20th Nov2020

‘The Ringmaster’ Review

by Phil Wheat

Stars: Anne Bergfeld, Karin Michelsen, Damon Younger, Kristoffer Fabricius, Mads Koudal, Kim Sønderholm, Gustav Scavenius | Written by Søren Juul Petersen, Carsten Juul Bladt | Directed by Søren Juul Petersen

Denmark is not really known for genre fare, even if it counts one of the hardest working independent genre actors today, Kim Sonderholm, who also appears in The Ringmaster (aka Finale), among its number. In fact it’s been over 4 years since the last (unless you count the genre-esque output of Lars Von Trier), Kasper Juhl’s Monstrosity. Now Søren Juul Petersen’s film looks to put Denmark on the horror map once again, with a film that isn’t afraid to actually be horrific!

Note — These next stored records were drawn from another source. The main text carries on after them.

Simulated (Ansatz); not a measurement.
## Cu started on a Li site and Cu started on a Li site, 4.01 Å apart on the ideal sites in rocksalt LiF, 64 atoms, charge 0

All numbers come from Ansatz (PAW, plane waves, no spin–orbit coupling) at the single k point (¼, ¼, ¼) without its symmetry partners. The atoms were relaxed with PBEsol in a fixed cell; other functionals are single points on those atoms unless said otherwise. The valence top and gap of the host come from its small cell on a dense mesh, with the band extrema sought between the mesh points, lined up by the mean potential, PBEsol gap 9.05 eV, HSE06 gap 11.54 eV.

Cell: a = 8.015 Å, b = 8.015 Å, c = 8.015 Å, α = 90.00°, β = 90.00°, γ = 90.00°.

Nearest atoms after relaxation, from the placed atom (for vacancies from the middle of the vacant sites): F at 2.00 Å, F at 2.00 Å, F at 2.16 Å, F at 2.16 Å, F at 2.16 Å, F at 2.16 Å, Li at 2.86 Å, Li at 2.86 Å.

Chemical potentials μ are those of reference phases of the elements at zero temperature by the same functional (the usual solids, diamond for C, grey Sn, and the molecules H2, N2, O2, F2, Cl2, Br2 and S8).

Set on the day that Denmark has reached the finals of the European Championships and everyone is glued to their TVs, Finale takes place, for the most part, at a small petrol station on the edge of town. This is where Agnes, on her final shift, before heading to Germany to start a new life, and Belinda work. They’re hoping, given the countries pre-occupation with the big game, for a quiet night but instead it turns out THEY have been chosen as players in an alltogether more gruesome game… and no customers means no witnesses.

Horror comes in all shapes and sizes – and yes, that includes those so-called “thrillers” that Hollywood refuses to pigeonhole as genre fare. But horror, in its rawest forms, was always uncomfortable viewing pushing the audience to their limits. That’s why the genre appeals, that’s where the genre pushes boundaries and that’s why there’s nothing quite like a horror movie. And under those terms The Ringmaster is most-certainly a HORROR movie.

Described as “challenging”, The Ringmaster is actually nothing of the sort. It is instead an old-school horror movie filled with evil men doing unspeakable, and more importantly horrific, things to their victims. That their victims here are two women seems to be where the “challenging” tag has come from. For woe betide any film sticks to the tropes of the genre and has female victims right?! I get that we’re supposed to have moved on from having women terrorised by evil men but sometimes, as is the case here, its fine to go with tradition and have women as the victims; after all where would horror be without the “final girl” trope? It’s a testament to the trope and to The Ringmaster itself, that the audience is rooting for the protagonists to survive and even more, get their comeuppance on their torturers.

And yes I did say torturers; because The Ringmaster features prolonged torture sequences come the second half, sequences which recall the likes of Hostel. In fact The Ringmaster is unexpectedly brutal. Brutal, in the “would normally be resigned to a DVD or streaming debut,” kind of brutal. Brutal in the sense that this film wouldn’t be out of place amongst a genre fans Unearthed Films collection. And given how timid distributors are these days to the more extreme end of horror cinema (the rise of censorship once again across the globe doesn’t help), it’s commendable that Jinga Films’ new horror label Danse Macabre gave this film a chance AND a cinema screening (no matter how short a window) – in its homeland The Ringmaster has gone straight to streaming for example. Yet it deserves so much better.

It’s not all about the torture of course. Like all good horror The Ringmaster has plenty to say about civilisation’s obsession with recording every aspect of their lives, be it via CCTV or the internet; the seedier side of the [dark] web and even – much like Level 16 before it – the divides in society between the haves and have-nots and how privilege and power more often than not corrupts.

Based on a solid core, namely actresses Anne Bergfeld and Karin Michelsen as Agnes and Belinda respectively; a truly villainous antagonist in The Ringmaster, played by Icelandic actor Damon Younger; and a script, story and structure that made for tense viewing, The Ringmaster feels like a breath of old-school horror fresh air in a sea of horror-thrillers and “elevated horror” and as such it’s very welcome, and richly needed.

***** 5/5

The Ringmaster will be available on DVD & Digital Download from 30th November, courtesy of Danse Macabre.